Adam’s massive television filled his entire desk; this suggested, to me, that he wasn’t that interested in, you know, studying, at his desk. Which is what the desk was for. The TV was probably only 28” across the diagonal, but this was 1998, and flat-panel plasma, LCD, and LED TVs were either prohibitively expensive or else didn’t really exist yet, so Adam’s massive television was an old-fashioned cathode ray tube, and thus deep. It was black, as I recall. I think Adam was from Scunthorpe. I cannot remember his surname for the life of me. He owned a pair of Versace jeans. I suspected they were knock-offs. I had never heard of Stone Island clothes until I met Adam. I have still never seen anyone wearing anything badged with Stone Island who looks as though they could legitimately afford it.
There was a little guy called Dave, who was a Brummie, I think. I remember little about him except that he liked a drink – I recall one incident where he downed a pint of lager in one go, brought it straight back up into his glass, and then drank it again, because, to all intents and purposes, it appeared to be unaltered apart from having lost a little fizz.

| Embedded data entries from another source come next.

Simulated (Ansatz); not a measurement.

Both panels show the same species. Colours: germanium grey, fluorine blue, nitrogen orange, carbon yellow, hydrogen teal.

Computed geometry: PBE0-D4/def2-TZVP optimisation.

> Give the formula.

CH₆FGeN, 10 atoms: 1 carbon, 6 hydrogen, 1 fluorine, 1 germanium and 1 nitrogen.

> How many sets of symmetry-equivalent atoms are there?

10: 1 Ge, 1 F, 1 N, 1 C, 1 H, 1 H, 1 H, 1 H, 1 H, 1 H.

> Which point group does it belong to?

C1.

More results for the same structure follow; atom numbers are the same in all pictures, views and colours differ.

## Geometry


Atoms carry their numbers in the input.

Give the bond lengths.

Then there was a guy called Jon or something who was from Croydon, or somewhere, in the room next to me. He’d play bad house music very loud. His name wasn’t Jon. I don’t know what it was. He’d go home at weekends. I think he had an old MG back there, probably working on fixing it up with his dad. He didn’t seem to deal very well with being away from home. I think he had a girlfriend back there, too.
Dan was Welsh but not so as you’d notice. He knew who Tricky was, I think, so I felt like I had more in common with him than any of the others. Brummie Dave owned a copy of Urban Hymns but only because everyone did back then. Dan could have gone one of two ways. He went the other way, and I don’t think I really spoke to him after the first six weeks.
That’s four. Plus me makes five. Our flat had six bedrooms and a kitchen. The sixth flatmate was definitely called John. His surname began with a P. I can’t remember it now. I once, in a fit of pique, called him “the worst person I have ever met”. He was prone to yelling things like “let’s fucken ‘ave it” and “you fucken cunt” very loudly, and downing pints of strong lager. In the first week, when everyone else put up posters and photos to stamp some personality on their blank halls of residence walls, John stuck up several dozen pieces of A4 paper upon which he had scribbled the phrase “YOU FUCKING CUNT”. I wasn’t convinced that this was a psychologically beneficial thing for him to do. I also suspected it indicated that he might be an absolute raving sociopath. I have a feeling he was doing Sports Studies with Management, or something.
In my first week I spent £250 on a minidisc walkman, theorising that if I spent my evenings in the computer room, messing about on the internet and listening to music, rather than getting hammered in the crappy nightclubs in town, it would soon prove to be a sound investment. Messing about on the internet and listening to music became a bit of a theme, obviously.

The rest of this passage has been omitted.